I left Little Pol Pot and returned to my motorbike parked near my hotel and headed down Sihanouk for the Killing Fields of Phnom Penh, about fifteen K from the city limits. Not unlike the boxcars that the Nazis used to transport the Jews, the lorries used by Pol Pot were filled with standing prisoners of S-21 (Tuol Sleng) carried out in the night, their hands tied snuggly behind their backs. They stood bunched together in the open air, squeezed too tightly to sit. 

My bike bumped along the pot-holes as I followed the fateful trail until the road turned left down into a farm about a kilometer off the main highway. I paid 1,000 Riel (25 cents) to a young boy to watch my bike as I walked over to a mound of red clay, white-bleached bones pushing at the surface. Policemen in khaki uniforms with epaulets looked on as I bent over to gently pull out a pair of little bones which were barely poking out, two hands and arms, white and tiny, still cinched together by white kite string, the cord bleached and frayed from sun and age. Tourists stopped and guides watched as I picked the knot loose and let the little hands fall free. People took photos, the police held their ground.  A symbolic gesture is all--The terror of Pol Pot and the Khmer Rouge is over now.

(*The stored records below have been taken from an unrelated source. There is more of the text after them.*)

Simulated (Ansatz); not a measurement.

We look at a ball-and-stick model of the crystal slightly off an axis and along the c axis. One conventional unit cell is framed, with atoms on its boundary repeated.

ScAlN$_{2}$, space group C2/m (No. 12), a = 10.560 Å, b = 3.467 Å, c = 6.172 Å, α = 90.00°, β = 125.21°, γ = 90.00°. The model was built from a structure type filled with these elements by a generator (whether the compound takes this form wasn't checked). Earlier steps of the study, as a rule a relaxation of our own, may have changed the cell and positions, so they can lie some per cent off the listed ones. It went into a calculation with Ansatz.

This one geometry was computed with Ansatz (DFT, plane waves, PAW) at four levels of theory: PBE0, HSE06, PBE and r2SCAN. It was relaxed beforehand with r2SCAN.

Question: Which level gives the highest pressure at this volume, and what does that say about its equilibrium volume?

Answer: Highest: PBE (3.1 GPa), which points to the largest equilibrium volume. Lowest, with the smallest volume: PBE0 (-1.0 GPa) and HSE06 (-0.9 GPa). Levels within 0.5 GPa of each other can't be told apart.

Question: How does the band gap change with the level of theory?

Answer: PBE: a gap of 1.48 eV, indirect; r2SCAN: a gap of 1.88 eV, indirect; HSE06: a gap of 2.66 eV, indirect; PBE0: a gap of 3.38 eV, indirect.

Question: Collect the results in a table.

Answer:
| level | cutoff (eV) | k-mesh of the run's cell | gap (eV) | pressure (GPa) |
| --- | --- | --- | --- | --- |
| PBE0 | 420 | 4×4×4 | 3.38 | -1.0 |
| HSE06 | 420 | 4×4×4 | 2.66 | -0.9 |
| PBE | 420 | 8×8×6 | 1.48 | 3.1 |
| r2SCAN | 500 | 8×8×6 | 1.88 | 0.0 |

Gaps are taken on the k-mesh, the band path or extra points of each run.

The tiny cinched hands are finally free..

 

But then at last away it flew,

And then 'twas mortal--well I knew,

For he would never thus have flown,

And left me twice so doubly lone,--

Lone--as the course within its shroud,

Lone--as a solitary cloud...

       The Prisoner of Chillon

       Lord Byron

 

A few months later....

 

Today I revisited Tuol Sleng museum and walked along its outer wall, peering in.  I felt something pulling on my pant leg and looked down-- there was Little Pol Pot, my gentle friend looking up at me, as if to say--"Where have you been?"   :-)

We Love Cats - We Love Cats

Little Pol Pot

 

From Phomn Penh,

Dan(ny)

 
Edited 01/14/24 06:00 AM
RE: Little Pol Pot and his Red Bandana
Posted Saturday, March 11, 2017 09:41 AM

Thanks my friend for another touching and well written story.  Being a Christian, I know the devil and how he and his demons work day and night to influence mankind to perform acts of cruelty most could not imagine.  I remember when I was younger and listened to him when he influenced me to do things that I am now ashamed to admit.  He still tries to influence me, but now I know his voice and I resist the temptations.  I am stronger than he is, but he will never stop trying to tempt me.  We all need to distinguish the evil from the good and do our best to resist temptation.  God smiles and the devil frowns every time we resist.  I just finished "The Screwtape Letters" found in the book: The Complete C. S. Lewis Signature Classics .  I highly recommend it.